3.1 Proposed semantics for inter-area routes

   To provide the above properties, this proposal defines the following
   syntax and semantics.

   An intra-area route is a route computed based on a prefix advertised
   by some IS-IS router in the area.  Thus, a prefix advertised in the
   L1 link state database may become a L1 intra-area route within the
   area of the advertiser.  Similarly, a prefix advertised in the L2
   link state database may become a L2 intra-area route within L2.
   Prefixes associated with an intra-area route are also said to be
   intra-area prefixes.

Expiration Date December 1999                                   [Page 5]

INTERNET DRAFT                                                 June 1999

   An inter-area route is a route computed based on a prefix advertised
   by an IS-IS router not in the local area.  Inter-area routes exist
   either in L2, in which case they are L1->L2 inter-area routes, or in
   L1, in which case they are L2->L1 inter-area routes.  Prefixes
   associated with an inter-area route area also said to be inter-area
   prefixes.

   External prefixes are reserved for prefixes originating outside of
   the IS-IS system, usually learned from another routing protocol.

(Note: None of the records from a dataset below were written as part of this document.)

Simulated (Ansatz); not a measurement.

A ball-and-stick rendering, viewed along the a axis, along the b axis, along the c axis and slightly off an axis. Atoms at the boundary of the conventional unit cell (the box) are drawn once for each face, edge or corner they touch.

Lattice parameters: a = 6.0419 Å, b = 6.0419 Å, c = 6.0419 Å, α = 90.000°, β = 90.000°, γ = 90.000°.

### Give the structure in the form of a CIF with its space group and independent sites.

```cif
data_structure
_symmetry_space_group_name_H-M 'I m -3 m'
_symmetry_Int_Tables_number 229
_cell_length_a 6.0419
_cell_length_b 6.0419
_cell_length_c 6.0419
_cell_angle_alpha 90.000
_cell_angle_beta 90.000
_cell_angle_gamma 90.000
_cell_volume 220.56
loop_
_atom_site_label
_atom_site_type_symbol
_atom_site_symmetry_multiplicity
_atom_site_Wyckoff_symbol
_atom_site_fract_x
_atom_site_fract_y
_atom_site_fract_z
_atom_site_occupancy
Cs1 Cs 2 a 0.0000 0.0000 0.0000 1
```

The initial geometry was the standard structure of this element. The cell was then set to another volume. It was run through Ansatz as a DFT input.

   The following tables describe the types of prefixes now defined
   within IS-IS and how they are encoded:

         Level-1 LSPs       |  Internal TLV (128)  | External TLV (130)
     ----------------------------------------------------------------------
     Internal metric-type   |   L1 intra-area      |   external           |
     ----------------------------------------------------------------------
     External metric-type   |   L2->L1 inter-area  |   external           |
     ----------------------------------------------------------------------

         Level-2 LSPs       |  Internal TLV (128)  | External TLV (130)
     ----------------------------------------------------------------------
     Internal metric-type   |   L2 intra-area  or  |   external           |
                            |   L1->L2 inter-area  |                      |
     ----------------------------------------------------------------------
     External metric-type   |   should not exist   |   external           |
     ----------------------------------------------------------------------

   Based on these definitions and encodings, this proposal defines the
   following redistribution rules:

   1) Only L1 intra-area prefixes and external prefixes are
   redistributed from L1 into L2.

   2) All prefixes can be redistributed from L2 into L1 and become L2-
   >L1 inter-area routes.  A L2 prefix must not be redistributed into a
   L1 area if that same prefix is an intra-area prefix in the L1 area.

   3) Within L1, an intra-area prefix is preferred over an inter-area
   prefix, regardless of the comparison of the metrics.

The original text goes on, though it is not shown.